Lineage driven tasks orchestration
Introduction
According to a new market pulse survey conducted by Matillion and International Data Group (IDG), which drew insight from 200 enterprise data professionals, companies are drawing from an average of over 400 different data sources. It doesn't stop there, but the survey found that, on average, enterprise data volumes are growing by 63 percent a month. This survey also didn’t take into account internal datasets generated internally by the enterprises.
With this growing rate of data assets, it becomes almost impossible to track the data lifecycle and design the correct workflows.
That's when Data Lineage comes in as it essentially gives you a bird's eye view of a data flow which in return facilitates your workflows’ orchestration.

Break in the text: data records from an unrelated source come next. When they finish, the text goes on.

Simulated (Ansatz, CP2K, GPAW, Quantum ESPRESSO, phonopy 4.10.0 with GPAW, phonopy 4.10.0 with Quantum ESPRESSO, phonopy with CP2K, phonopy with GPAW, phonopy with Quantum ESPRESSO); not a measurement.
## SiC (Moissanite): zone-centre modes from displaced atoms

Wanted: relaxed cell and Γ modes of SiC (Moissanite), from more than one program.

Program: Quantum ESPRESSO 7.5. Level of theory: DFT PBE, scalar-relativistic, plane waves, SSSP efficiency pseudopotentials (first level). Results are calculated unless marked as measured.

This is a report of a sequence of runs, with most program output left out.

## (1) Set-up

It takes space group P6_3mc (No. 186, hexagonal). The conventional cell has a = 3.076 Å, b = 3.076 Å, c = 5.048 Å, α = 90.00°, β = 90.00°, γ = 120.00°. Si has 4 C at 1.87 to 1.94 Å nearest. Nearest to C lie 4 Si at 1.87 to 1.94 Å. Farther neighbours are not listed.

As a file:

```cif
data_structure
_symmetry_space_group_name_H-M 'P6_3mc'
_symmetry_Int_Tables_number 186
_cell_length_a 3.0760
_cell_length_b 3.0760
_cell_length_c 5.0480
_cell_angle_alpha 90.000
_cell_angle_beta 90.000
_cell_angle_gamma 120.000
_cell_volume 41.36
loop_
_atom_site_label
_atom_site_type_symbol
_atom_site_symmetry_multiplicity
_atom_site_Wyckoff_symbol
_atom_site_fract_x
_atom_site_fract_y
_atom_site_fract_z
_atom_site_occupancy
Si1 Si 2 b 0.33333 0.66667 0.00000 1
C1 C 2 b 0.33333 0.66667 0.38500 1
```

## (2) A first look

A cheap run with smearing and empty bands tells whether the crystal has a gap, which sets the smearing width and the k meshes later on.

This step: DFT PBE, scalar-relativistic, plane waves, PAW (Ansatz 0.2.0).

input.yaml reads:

In this article we are going to discuss
- Data Lineage and its use cases
- Workflow orchestration and how data lineage play a role in it
- How did we manage to get full data lineage model and use it on our workflow orchestration
- How we implemented task orchestration guided with data lineage in our system
What is Data Lineage?
Data lineage is the process of tracking the data lifecycle in your system, from data sources to consumption and any transformation in between. This tracking is then visualized as a graph with data assets represented as nodes, thus giving us visibility of how each data asset was built and aggregated and who is responsible for it and each source transformation.
Data Lineage use cases
Identify important resources
Think about a scenario where you are subscribed to multiple data sources and now you want to evaluate these sources and see if it’s worth keeping your subscription there.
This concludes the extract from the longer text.